2.4 Splitting into train/test

set.seed(123)  
split <- createDataPartition(csdata$DlqIn2Years, p = 0.7, list = FALSE)
train <- csdata[split, ] 
test <- csdata[-split, ]

This code performs a stratified split of the dataset csdata into training and testing subsets, which is a crucial step in building and evaluating a predictive model. The line set.seed(123) ensures that the random sampling process is reproducible, meaning the same split will be obtained each time the code is run. The function createDataPartition() selects 70% of the data (as specified by p = 0.7) while maintaining the original distribution of the target variable DlqIn2Years, ensuring balanced representation of both classes in the training set. The resulting indices are then used to split the dataset into train (70%) and test (30%) sets. This approach enables the model to be trained on one portion of the data and tested on an unseen portion, providing a more accurate evaluation of the model’s predictive performance.

2.5 Model: Random Forest

rf_model <- randomForest(DlqIn2Years ~ ., data = train, ntree = 100, importance = TRUE)   
varImpPlot(rf_model)

This plot illustrates the importance of each variable in the Random Forest model used to predict DlqIn2Years, which indicates whether a client will default within the next two years. The chart is split into two parts: the left side represents MeanDecreaseAccuracy, which measures how much the model’s accuracy decreases when a variable is removed, while the right side shows MeanDecreaseGini, reflecting the variable’s importance in splitting decisions within the decision trees. According to the Gini index, the most important predictors are: UtilizationOfUnsecLines (unsecured credit line utilization), DebtRtio (debt-to-income ratio), MonthlyIncm (monthly income), AgeInYears (age), and NoOfTimes90DaysLate (number of times the client was more than 90 days late).

2.5 Data Exploring

Exploratory Data Analysis (EDA) was conducted to better understand the characteristics and distribution of variables prior to model development. The analysis showed that the distribution of classes between defaulted and non-defaulted customers was well balanced in the training and testing data, ensuring a fair estimation process.

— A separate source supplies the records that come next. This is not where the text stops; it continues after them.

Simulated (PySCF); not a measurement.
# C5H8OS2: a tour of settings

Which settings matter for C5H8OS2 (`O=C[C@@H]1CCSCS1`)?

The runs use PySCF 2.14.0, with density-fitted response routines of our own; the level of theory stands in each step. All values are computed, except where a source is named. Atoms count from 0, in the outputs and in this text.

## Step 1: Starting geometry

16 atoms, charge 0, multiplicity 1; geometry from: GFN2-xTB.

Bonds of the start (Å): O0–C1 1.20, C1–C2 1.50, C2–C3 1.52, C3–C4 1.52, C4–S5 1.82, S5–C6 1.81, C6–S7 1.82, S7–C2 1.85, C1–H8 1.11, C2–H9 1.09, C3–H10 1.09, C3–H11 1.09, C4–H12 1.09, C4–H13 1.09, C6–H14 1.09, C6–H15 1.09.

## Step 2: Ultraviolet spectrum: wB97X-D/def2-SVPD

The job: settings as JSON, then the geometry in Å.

distribution in training set
0	1
0.93315302	0.3384698

distribution in test set
0	1
0.99317629	0.6682371

The distribution indicates that while both datasets preserve a reasonable balance between classes, the testing set shows a slightly higher proportion of delinquent clients.

The histogram illustrates the distribution of the Debt Ratio variable across default status categories (DlqIn2Years). The majority of clients have a very low debt ratio, clustered near zero. However, a small portion of the population exhibits extremely high debt ratios, with values exceeding 5000.

The boxplot displays the distribution of monthly income across default statuses (DlqIn2Years). Clients who did not default (DlqIn2Years = 0) exhibit a higher median monthly income compared to those who defaulted (DlqIn2Years = 1).

The plot shows the importance of variables in the Random Forest model for predicting loan default (DlqIn2Years).

The most influential variables are:

UtilizationOfUnsecLines (utilization of unsecured credit lines),

DebtRatio (debt-to-income ratio),

MonthlyIncm (monthly income), and

AgeInYears (age of the borrower).

2.5 Model Performance Evaluation

To evaluate the predictive performance of the model, a Random Forest classifier was trained on the training dataset and tested on the unseen test set. The model’s predictive power was assessed using accuracy, AUC (Area Under the Curve) from the ROC curve

An AUC of 0.841 means that the model has an 84.1% chance of correctly ranking a customer with a default higher than one without a default, when selected at random.

Section 3: SQL-Summarized Examples and Answers

3.1 How many clients have age lower than 34?

SQL Statement:

SELECT COUNT(*) AS Under_34_years  
FROM csdata_export  
WHERE  AgeInYears < 34;

Under_34_years

17085

Interpretation: The SQL statement shows that there are 17,085 clients who are younger than 34 years old.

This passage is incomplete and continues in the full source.